Surendra,
Your recommended config change fixed my issue. Azure Managed Service Identity
works for me now and I can write checkpoints to ADLSGen2 storage. My client id
is the managed identity that is attached to the azure Kubernetes nodepools. For
anyone else facing this issue, my configurations to get this working in the
Kubernetes yaml are:
flinkConfigurations:
fs.azure.createRemoteFileSystemDuringInitialization: "true"
fs.azure.account.oauth.provider.type.<storage_account_name>.dfs.core.windows.net:
org.apache.flink.fs.shaded.hadoop3.org.apache.hadoop.fs.azurebfs.oauth2.MsiTokenProvider
fs.azure.account.oauth2.msi.tenant.
<storage_account_name>.dfs.core.windows.net: <Azure Tenant ID>
fs.azure.account.oauth2.client.id.
<storage_account_name>.dfs.core.windows.net: <Managed Service Identity Client
ID>
fs.azure.account.oauth2.client.endpoint.
<storage_account_name>.dfs.core.windows.net:
https://login.microsoftonline.com/<Azure Tenant ID>/oauth2/token
Also this environment variable has to be added to the Kubernetes yaml
configuration
containers:
# Do not change the main container name
- name: flink-main-container
env:
- name: ENABLE_BUILT_IN_PLUGINS
value: flink-azure-fs-hadoop-1.16.1.jar
This azure managed service identity configuration should be added to the flink
docs. I couldn’t find anywhere that the fs.azure.account.oauth.provider.type
had to be set as
org.apache.flink.fs.shaded.hadoop3.org.apache.hadoop.fs.azurebfs.oauth2.MsiTokenProvider
From: Surendra Singh Lilhore <[email protected]>
Sent: Tuesday, May 16, 2023 11:46 PM
To: Ivan Webber <[email protected]>
Cc: DEROCCO, CHRISTOPHER <[email protected]>; Shammon FY <[email protected]>;
[email protected]
Subject: Re: MSI Auth to Azure Storage Account with Flink Apache Operator not
working
Hi DEROCCO,
Flink uses shaded jars for the Hadoop Azure Storage plugin, so in order to
correct the ClassNotFoundException, you need to adjust the configuration.
Please configure the MSITokenProvider as shown below.

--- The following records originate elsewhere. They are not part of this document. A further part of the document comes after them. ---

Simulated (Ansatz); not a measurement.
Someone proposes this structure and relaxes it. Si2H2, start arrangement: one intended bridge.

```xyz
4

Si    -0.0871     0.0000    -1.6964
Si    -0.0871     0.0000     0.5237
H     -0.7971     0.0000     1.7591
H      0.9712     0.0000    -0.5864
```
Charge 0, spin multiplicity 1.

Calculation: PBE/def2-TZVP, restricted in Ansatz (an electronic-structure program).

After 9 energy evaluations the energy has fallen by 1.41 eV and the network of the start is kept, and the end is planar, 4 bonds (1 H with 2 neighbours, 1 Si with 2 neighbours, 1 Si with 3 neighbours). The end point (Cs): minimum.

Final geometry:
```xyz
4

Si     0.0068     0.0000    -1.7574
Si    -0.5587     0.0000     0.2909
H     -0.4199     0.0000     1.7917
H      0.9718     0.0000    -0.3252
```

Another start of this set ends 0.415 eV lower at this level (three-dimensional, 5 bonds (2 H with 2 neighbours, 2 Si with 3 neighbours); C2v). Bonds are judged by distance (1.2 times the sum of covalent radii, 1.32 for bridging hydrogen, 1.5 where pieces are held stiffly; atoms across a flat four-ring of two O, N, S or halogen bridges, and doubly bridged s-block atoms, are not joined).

fs.azure.account.oauth.provider.type:
org.apache.flink.fs.shaded.hadoop3.org.apache.hadoop.fs.azurebfs.oauth2.MsiTokenProvider
Thanks
Surendra
On Wed, May 17, 2023 at 5:32 AM Ivan Webber via user
<[email protected]<mailto:[email protected]>> wrote:
When you create your cluster you probably need to ensure the following settings
are set. I briefly looked into MSI but ended up using Azure Key Vault with
CSI-storage driver for initial prototype
(https://github.com/MicrosoftDocs/azure-docs/blob/main/articles/aks/csi-secrets-store-driver.md#upgrade-an-existing-aks-cluster-with-azure-key-vault-provider-for-secrets-store-csi-driver-support<https://urldefense.com/v3/__https:/github.com/MicrosoftDocs/azure-docs/blob/main/articles/aks/csi-secrets-store-driver.md*upgrade-an-existing-aks-cluster-with-azure-key-vault-provider-for-secrets-store-csi-driver-support__;Iw!!BhdT!iKqopXbK8CmuTNzfeMy7YIENZID6mDog1vC7RonlcCPJ33cegpcwXpHjtqYV1HDWO3bIWCPxwuHxW0-o0PEq2cCN$>).
For me it helped to think about it as Hadoop configuration.
If you do get MSI working I would be interested in hearing what made it work
for you, so be sure to update the docs or put it on this thread.
#### To create from scratch
Create an AKS cluster with the required settings.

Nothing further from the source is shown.